Investors tend to get swayed by smoking-hot tech stocks. But what about smoking-hot smoking stocks?
Bloomberg reported that among the biggest names in the Standard and Poor’s Index, which sports a broad swath of industries, tech may be the marquee group behind the first-quarter 5.6 percent gain. But the performance of the S&P as a whole is not carried just on the shoulders of companies such as Amazon. An old-guard name, about as old-guard as it gets, has been right up there with the household names that dabble in bits and bytes.
They don’t call it “Big Tobacco” for nothing. Philip Morris International notched a 3.3 percent gain for the quarter, placing the firm as number four in the index as measured by market cap, behind Apple, Amazon and Facebook. The stock recently fetched $112 and held a market cap of $175 billion. That comes on the heels of 23 percent gains last year.
Among the reasons that PM (that’s the ticker) has gained ground this year: The cigarette maker may be increasingly viewed as having tech-focused plans, as Bloomberg reported, predicated on a smokeless roadmap, tied to what is known as heated tobacco. Investors may also be cheered by dividends, a relatively low effective tax rate (which, of course, helps profits) and international presence that helps insulate the firm against the shocks that might come with any single economy.

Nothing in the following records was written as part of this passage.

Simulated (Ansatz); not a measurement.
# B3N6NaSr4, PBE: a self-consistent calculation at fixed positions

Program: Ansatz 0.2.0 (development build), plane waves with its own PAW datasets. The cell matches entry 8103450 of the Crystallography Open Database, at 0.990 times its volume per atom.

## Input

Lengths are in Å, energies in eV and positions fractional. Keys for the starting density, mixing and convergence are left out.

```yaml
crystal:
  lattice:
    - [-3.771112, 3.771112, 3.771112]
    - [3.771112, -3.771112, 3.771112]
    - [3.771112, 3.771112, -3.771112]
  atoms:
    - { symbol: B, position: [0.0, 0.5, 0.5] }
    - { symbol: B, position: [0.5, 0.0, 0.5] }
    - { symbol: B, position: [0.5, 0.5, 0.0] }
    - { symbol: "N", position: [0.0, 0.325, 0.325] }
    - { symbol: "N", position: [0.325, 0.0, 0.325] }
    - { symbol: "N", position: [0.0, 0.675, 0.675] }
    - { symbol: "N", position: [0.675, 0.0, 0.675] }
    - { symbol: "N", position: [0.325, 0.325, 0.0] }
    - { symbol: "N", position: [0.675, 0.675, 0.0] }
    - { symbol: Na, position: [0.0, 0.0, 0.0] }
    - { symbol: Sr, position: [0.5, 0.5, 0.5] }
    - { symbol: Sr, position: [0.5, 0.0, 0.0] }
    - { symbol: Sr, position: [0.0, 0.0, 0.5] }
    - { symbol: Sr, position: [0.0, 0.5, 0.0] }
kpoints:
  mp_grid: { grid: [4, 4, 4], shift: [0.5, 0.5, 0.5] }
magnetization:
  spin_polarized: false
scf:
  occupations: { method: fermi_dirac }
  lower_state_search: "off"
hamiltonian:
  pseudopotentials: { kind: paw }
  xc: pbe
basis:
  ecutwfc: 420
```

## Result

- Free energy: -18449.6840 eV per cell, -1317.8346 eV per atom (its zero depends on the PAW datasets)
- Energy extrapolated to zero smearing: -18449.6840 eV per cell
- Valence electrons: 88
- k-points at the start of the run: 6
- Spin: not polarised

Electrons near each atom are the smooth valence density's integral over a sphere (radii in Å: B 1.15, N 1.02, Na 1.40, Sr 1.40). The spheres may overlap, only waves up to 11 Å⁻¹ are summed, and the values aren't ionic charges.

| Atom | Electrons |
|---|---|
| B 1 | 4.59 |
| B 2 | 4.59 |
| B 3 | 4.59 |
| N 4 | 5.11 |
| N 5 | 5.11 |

As for the movement beyond burning tobacco leaves and inhaling them, the company has been spending billions of dollars on IQOS, which is a smokeless cigarette and has been termed “heat not burn.” Pending the status of applications that are in place with the Food and Drug Administration, IQOS could be on U.S. shelves within the next year, said the newswire.
The name is popular, too, as more than 30 percent of mutual funds (as measured by Bank of America) hold the stock, but even then PM shares have room for uptake, as they are not among the top five names within consumer staples held by the mutual fund industry at large, Bank of America estimated. As for the potential buying activity for the future, Savita Subramanian, who serves as chief U.S. equity strategist at Bank of America, said in a report issued last week that “managers increased their exposure in tech again this month, bringing its relative weight to the second-highest level in our data history. In contrast, staples and utilities are currently at record underweights.”